A Problem for Pawlenty

Written by David Frum on Wednesday December 23, 2009

Charles Johnson of Little Green Footballs took strenuous exception to Gov. Tim Pawlenty's comments about teaching creationism in his recent Newsweek interview. The interview - and Johnson's reaction - bespeak a religious problem for Pawlenty that will require much tact on his part and that of his campaign team.

Charles Johnson of Little Green Footballs took strenuous exception to Gov. Tim Pawlenty's Newsweek interview.

Tim Pawlenty, the very model of a modern GOP candidate, considered by many as a possible front runner for the Presidency in 2012: Anti-science and anti-gay.

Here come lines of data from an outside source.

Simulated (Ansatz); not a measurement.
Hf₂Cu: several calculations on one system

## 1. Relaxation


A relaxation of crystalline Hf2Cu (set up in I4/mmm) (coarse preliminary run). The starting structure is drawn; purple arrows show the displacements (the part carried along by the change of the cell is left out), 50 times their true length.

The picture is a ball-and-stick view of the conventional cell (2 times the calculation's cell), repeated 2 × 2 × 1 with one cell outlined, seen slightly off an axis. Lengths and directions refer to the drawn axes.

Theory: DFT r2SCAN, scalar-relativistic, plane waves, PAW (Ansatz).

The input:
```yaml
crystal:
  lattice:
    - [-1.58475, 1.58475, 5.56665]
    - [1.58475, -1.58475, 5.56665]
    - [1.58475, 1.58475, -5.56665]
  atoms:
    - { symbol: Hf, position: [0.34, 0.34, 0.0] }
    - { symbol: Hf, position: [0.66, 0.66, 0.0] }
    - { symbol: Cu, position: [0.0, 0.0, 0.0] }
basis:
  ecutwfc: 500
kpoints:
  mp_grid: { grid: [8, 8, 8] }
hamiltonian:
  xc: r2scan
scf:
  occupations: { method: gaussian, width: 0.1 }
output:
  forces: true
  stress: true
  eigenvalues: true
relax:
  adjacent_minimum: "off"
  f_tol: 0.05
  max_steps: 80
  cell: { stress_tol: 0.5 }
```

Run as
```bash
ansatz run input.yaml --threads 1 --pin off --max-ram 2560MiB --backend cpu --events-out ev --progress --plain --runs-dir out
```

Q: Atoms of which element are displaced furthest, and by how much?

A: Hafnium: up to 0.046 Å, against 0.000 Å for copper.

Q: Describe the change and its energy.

Let me ask you about social issues your party has been dealing with. In her book, Palin claims that McCain’s handlers wanted her to be silent about her belief in creationism. How would you describe your view?

I can tell you how we handle it in Minnesota. We leave it to the local school districts. We don’t mandate a curriculum or an approach. We allow for something called “intelligent design” to be discussed as a comparative theory. It doesn’t have to be in science class.

Is this a kind of “moderate” creationism?

Well, Pawlenty is clearly trying to soft-pedal it, but no, there’s nothing “moderate” about this. The fact is that “intelligent design” has no validity whatsoever, as a “comparative theory” or any other kind of theory. ID is not a “theory” at all in the scientific sense — it’s a marketing ploy to repackage fundamentalist Christian creationism in a cheap pseudo-scientific suit.

Johnson's comment seems to me radically unfair. Pawlenty is a model of sensible modern conservatism. His answers to Newsweek's barbed questions indicate an instinct for practical compromise, even as he eschews any personal support for creationism.

That said, the interview - and Johnson's reaction - bespeak a religious problem for Pawlenty that will require much tact on his part and that of his campaign team.

Pawlenty now attends an evangelical church, but he was born and raised a Roman Catholic. He changed denominations at marriage, accepting his wife's evangelical faith.

Without pretending any insight into the souls of the Pawlenty family, I'd guess a trajectory along the following lines. A not especially religious man married a rather more religious woman. She wished the whole family to worship together, and since affiliation mattered more to her, the man followed his wife to the church of her family. Decisions like that must happen a million times a year in this multidenominational country.

But this decision contains two landmines.

1) How will Catholic voters feel about a candidate who left the church? In 1944, President Roosevelt ruled out South Carolina's James F. Byrne as a running mate in large part because he feared Byrne's departure from the church into which he was born (also for marital reasons) would offend Catholic voters.

2) How will evangelical voters feel about a man whose conversion narrative is so pragmatic?

Suggesting that Pawlenty's reaffiliation was motivated by family concerns does not imply that the conversion is insincere. Far from it! It's honorably and attractively American to suspect that most of the differences between religions are more or less decorative ethnocultural elements atop the deep stratum of moral and ethical truth we call the Judaeo-Christian tradition. I wonder if God regards our attempts at theology more or less the way a parent feels about the clay napkin rings the children fabricate at summer camp: the intention is much more attractive than the product. In which case, honoring your spouse pleases Him much more than guessing correctly which religious tradition is least flawed and distorted by human fallibility.

But that's just one man's view. And I don't vote in Iowa.